Background – Towards a National Park Reserve for Sable Island
In January 2010, the Government of Canada and the Government of Nova Scotia signed a Memorandum of Understanding (MOU) that committed both governments to pursue federal protected area status for Sable Island, either as a national park or a national wildlife area. The Canada-Nova Scotia Sable Island Task Group, created as a result of the MOU, was mandated to determine whether a national wildlife area or a national park would best meet the needs of Sable Island. In its report submitted on April 22, 2010, the Task Group recommended that Sable Island be designated as a national park under the Canada National Parks Act.
© Parks Canada
Sable Island, in addition to Kejimkujik National Park and National Historic Site represents the Atlantic Coast Plain natural region of Canada’s national park system.
On May 18, 2010, the Honourable Jim Prentice, Canada’s former Minister of the Environment and Minister Responsible for Parks Canada, and the Honourable John MacDonell, Nova Scotia’s former Minister of Natural Resources, announced that the governments of Canada and Nova Scotia accepted the Task Group’s recommendation and would take the necessary steps to designate Sable Island as a national park under the Canada National Parks Act for the benefit of current and future generations.
© Parks Canada
Between June and September of 2010, a public engagement process was undertaken by Parks Canada in order to collect input on the proposed national park for Sable Island. The passion for and great interest Canadians have in Sable Island is evident in the submissions received from across Canada and abroad, expressing support and highlighting ideas, concerns and visions for the future of Sable Island as a national park. Parks Canada received approximately 2,800 responses, including comments at the open houses, online submissions, emails and letters. A summary of public input was released in January 2011 and is available to download.

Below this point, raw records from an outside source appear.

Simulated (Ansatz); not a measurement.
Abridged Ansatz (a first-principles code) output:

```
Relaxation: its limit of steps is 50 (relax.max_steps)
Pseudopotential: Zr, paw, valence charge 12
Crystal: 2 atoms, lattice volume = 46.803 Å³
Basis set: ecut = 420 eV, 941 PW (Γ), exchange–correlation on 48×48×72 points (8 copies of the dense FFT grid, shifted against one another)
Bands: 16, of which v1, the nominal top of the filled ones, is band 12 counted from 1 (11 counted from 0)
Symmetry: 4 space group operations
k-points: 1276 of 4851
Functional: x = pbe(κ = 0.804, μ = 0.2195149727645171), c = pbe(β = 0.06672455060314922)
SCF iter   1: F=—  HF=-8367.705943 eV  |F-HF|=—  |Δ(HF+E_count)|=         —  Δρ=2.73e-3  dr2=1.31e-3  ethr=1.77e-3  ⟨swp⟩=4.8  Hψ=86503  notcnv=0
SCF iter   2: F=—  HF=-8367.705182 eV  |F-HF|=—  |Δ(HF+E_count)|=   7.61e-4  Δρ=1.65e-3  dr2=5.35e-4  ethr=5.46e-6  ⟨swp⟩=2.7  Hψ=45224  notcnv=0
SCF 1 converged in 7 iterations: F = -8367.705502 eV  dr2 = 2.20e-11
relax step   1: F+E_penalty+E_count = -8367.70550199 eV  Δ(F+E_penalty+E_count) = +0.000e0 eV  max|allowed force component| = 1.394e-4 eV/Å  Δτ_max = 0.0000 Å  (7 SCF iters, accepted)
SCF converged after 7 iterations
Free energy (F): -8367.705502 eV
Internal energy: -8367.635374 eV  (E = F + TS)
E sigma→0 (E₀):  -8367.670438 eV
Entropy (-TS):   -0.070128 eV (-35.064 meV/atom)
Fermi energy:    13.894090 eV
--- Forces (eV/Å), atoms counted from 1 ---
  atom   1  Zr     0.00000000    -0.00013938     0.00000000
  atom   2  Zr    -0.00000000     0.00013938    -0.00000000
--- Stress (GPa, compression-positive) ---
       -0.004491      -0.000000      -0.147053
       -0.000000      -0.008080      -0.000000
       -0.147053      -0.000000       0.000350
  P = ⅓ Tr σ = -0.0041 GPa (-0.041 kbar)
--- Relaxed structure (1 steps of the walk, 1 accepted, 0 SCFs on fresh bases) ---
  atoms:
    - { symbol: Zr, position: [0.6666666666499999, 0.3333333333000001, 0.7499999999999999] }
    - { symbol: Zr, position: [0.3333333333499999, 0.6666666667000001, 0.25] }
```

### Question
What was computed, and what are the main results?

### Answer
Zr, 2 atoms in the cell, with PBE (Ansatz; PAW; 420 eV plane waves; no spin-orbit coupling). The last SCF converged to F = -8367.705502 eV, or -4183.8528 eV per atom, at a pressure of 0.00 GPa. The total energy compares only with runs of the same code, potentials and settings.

Canadians expressed overwhelming support for the designation of Sable Island as a national park. Parks Canada also heard that Canadians:
• Feel it is important to maintain the ecological integrity and protect the cultural resources of Sable Island through careful management;
• Are interested in opportunities for visitor experiences on the island that ensure the protection of its unique sense of place and resources; and
• Are interested in opportunities to discover Sable Island through innovative outreach and education initiatives that bring the Sable Island experience to Canadians in their homes, communities and schools.
Formal consultations with the Mi’kmaq of Nova Scotia were also undertaken and are ongoing.
The Honourable Peter Kent, Canada’s Minister of the Environment and Minister responsible for Parks Canada, and the Honourable Darrel Dexter, Premier of Nova Scotia, sign the Memorandum of Agreement to Establish a National Park for Sable Island on October 17, 2011. At left is the Honourable Peter MacKay, Canada’s Minister of National Defence and Regional Minister for Nova Scotia; at right is Leonard Preyra, Member of Nova Scotia’s Legislative Assembly responsible for Sable Island. © Parks Canada
On October 17, 2011 the Government of Canada and the Government of Nova Scotia signed a Memorandum of Agreement to Establish a National Park at Sable Island. The agreement was signed by the Honourable Peter Kent, Canada’s Minister of the Environment and Minister responsible for Parks Canada, and the Honourable Darrel Dexter, Premier of Nova Scotia, and outlines the terms and conditions by which the national park reserve will be established and managed. The next step is to designate Sable Island a national park reserve under the Canada National Parks Act. The governments of Canada and Nova Scotia will also work together to enact a legislative ban on drilling from the surface of Sable Island and out to one nautical mile.
Since April 1, 2012, Parks Canada is the main point of contact for Sable Island National Park Reserve, and is coordinating all access to the island. This coming year is a transition year, whereby Parks Canada will continue to work closely with other federal partners to facilitate a smooth transition. By taking the time to learn about the island including working with partners and stakeholders who have extensive knowledge of Sable Island, Parks Canada will develop a foundation of knowledge for future decision making.